Strategy 2: Docker Layer Caching in CI


yaml
- name: Set up Docker Buildx
  uses: docker/setup-buildx-action@v2

- name: Build and push
  uses: docker/build-push-action@v4
  with:
    context: .
    push: true
    tags: myapp:latest
    cache-from: type=registry,ref=myapp:buildcache
    cache-to: type=registry,ref=myapp:buildcache,mode=max

This caches Docker layers between builds. Our Docker builds went from 12 minutes to 3 minutes.

Strategy 3: Parallel Jobs


yaml
jobs:
  test:
    runs-on: ubuntu-latest
    strategy:
      matrix:
        python-version: ['3.9', '3.10', '3.11']
    steps:
      - uses: actions/checkout@v3
      - uses: actions/setup-python@v4
        with:
          python-version: ${{ matrix.python-version }}
      - run: pip install -r requirements.txt
      - run: pytest

  lint:
    runs-on: ubuntu-latest
    steps:
      - uses: actions/checkout@v3
      - run: flake8 .
      - run: black --check .

  build:
    runs-on: ubuntu-latest
    needs: [test, lint]
    steps:
      - uses: actions/checkout@v3
      - run: docker build -t myapp .

Tests, linting, and builds run simultaneously. Total pipeline time reduced by 60%.

Security Scanning: Catching Vulnerabilities Early

Nothing ruins your day like a security audit finding critical vulnerabilities in production. Integrate scanning into CI:


yaml
- name: Run Trivy vulnerability scanner
  uses: aquasecurity/trivy-action@master
  with:
    image-ref: 'myapp:latest'
    format: 'sarif'
    output: 'trivy-results.sarif'
    severity: 'CRITICAL,HIGH'

- name: Upload Trivy results to GitHub Security
  uses: github/codeql-action/upload-sarif@v2
  with:
    sarif_file: 'trivy-results.sarif'

We caught a critical vulnerability in a Python dependency this way—before it hit production.

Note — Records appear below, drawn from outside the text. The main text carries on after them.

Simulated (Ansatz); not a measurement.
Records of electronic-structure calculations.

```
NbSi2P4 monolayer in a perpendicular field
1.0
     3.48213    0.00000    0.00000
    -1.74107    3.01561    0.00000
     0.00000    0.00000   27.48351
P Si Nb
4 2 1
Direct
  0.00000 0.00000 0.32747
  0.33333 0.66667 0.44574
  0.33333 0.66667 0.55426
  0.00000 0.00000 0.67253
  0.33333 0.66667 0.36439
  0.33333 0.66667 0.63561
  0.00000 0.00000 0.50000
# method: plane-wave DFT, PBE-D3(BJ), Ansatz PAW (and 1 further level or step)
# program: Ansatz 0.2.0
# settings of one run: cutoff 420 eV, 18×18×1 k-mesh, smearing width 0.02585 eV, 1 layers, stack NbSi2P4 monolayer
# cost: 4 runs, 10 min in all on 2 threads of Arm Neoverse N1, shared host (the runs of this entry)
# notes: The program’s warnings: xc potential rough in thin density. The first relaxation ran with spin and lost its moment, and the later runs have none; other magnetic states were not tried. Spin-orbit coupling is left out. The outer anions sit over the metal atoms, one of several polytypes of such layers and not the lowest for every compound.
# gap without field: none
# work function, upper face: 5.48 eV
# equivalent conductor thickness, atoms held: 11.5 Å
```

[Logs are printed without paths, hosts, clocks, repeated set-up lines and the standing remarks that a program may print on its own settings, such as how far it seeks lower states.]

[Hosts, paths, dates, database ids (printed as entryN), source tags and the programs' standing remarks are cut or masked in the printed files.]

For even more comprehensive scanning:


yaml
- name: Run Snyk to check for vulnerabilities
  uses: snyk/actions/python@master
  env:
    SNYK_TOKEN: ${{ secrets.SNYK_TOKEN }}
  with:
    args: --severity-threshold=high

Docker Compose for Local Development

One frustration I hear constantly: "It works on my machine." Docker Compose solves this:


yaml
version: '3.8'

services:
  app:
    build: .
    ports:
      - "8000:8000"
    volumes:
      - .:/app
    environment:
      - DATABASE_URL=postgresql://user:pass@db:5432/mydb
      - REDIS_URL=redis://redis:6379
    depends_on:
      - db
      - redis
    command: uvicorn app.main:app --host 0.0.0.0 --reload

  db:
    image: postgres:15
    environment:
      - POSTGRES_USER=user
      - POSTGRES_PASSWORD=pass
      - POSTGRES_DB=mydb
    volumes:
      - postgres_data:/var/lib/postgresql/data
    ports:
      - "5432:5432"

  redis:
    image: redis:7-alpine
    ports:
      - "6379:6379"

volumes:
  postgres_data:

Now every developer runs

code

docker-compose up

and has an identical environment. No more "I have a different PostgreSQL version" debugging sessions.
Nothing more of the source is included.